But actually, there's no need for vec_contruct from each element, it will be optimized to

   <bb 2> [local count: 1073741824]:
  _2 = BIT_FIELD_REF <src_18(D), 256, 0>;
  vect__2.4_32 = (vector(8) long long int) _2;
  *dst_28(D) = vect__2.4_32;
  return;

So at the time slp2 can realize the optimization and categorize vec_contruct cost more accurately, we can avoid this regression.
Comment 1 Richard Biener 2021-07-29 06:55:56 UTC
The basic-block vectorizer is currently limited as to what "existing" vectors it recognizes.  In this testcase we're accessing only the lowpart of 'src',
something we cannot yet model in vectorizable_slp_permutation.  The specific
case isn't hard to fix, we'd get

  <bb 2> [local count: 1073741824]:
  _31 = VIEW_CONVERT_EXPR<vector(8) int>(src_18(D));
  vect__2.4_33 = [vec_unpack_lo_expr] _31;
  vect__2.4_34 = [vec_unpack_hi_expr] _31;
  MEM <vector(4) long long int> [(long long int *)&tem] = vect__2.4_33;
  MEM <vector(4) long long int> [(long long int *)&tem + 32B] = vect__2.4_34;
  _17 = MEM[(v8di *)&tem];
  *dst_28(D) = _17;
  tem ={v} {CLOBBER};
  return;

so we then fail to elide the temporary, producing

bar_s32_s64:
.LFB0:
        .cfi_startproc
        pushq   %rbp
        .cfi_def_cfa_offset 16
        .cfi_offset 6, -16
        vpmovsxdq       %xmm0, %ymm1
        vextracti128    $0x1, %ymm0, %xmm0
        movq    %rsp, %rbp
        .cfi_def_cfa_register 6
        andq    $-64, %rsp
        subq    $8, %rsp
        vpmovsxdq       %xmm0, %ymm0
        vmovdqa %ymm1, -56(%rsp)
        vmovdqa %ymm0, -24(%rsp)
        vmovdqa64       -56(%rsp), %zmm2
        vmovdqa64       %zmm2, (%rdi)
        leave
        .cfi_def_cfa 7, 8
        ret

it looks like there's no V8SI->V8DI conversion optab or we choose V4DI
for some other reason as prefered vector mode.
Comment 2 Hongtao.liu 2021-07-29 07:03:40 UTC
> it looks like there's no V8SI->V8DI conversion optab or we choose V4DI
> for some other reason as prefered vector mode.

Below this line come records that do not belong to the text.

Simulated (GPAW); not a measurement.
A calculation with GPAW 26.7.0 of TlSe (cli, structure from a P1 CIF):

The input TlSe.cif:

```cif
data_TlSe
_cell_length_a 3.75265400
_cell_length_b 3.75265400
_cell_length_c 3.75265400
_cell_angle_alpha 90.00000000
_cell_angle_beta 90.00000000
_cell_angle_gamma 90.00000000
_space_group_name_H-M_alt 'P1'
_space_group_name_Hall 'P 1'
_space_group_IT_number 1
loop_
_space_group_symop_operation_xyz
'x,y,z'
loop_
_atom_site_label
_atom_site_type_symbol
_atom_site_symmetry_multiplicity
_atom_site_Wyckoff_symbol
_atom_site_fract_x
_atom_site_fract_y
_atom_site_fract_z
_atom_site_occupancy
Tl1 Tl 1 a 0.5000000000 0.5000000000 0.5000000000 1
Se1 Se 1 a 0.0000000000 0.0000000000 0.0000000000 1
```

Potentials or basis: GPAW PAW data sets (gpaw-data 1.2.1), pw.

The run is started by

We have, just need to add -mprefer-vector-width=512, the we'll get

bar_s32_s64:
  vpmovsxdq zmm0, ymm0
  vmovdqa64 ZMMWORD PTR [rdi], zmm0
  ret
Comment 3 Richard Biener 2022-05-20 09:03:08 UTC
Some pending enhancements would allow us to use VEC_PERM_EXPR with different input modes from output mode and thus make implementation of this easier.
vectorizable_slp_permutation doesn't yet support that though.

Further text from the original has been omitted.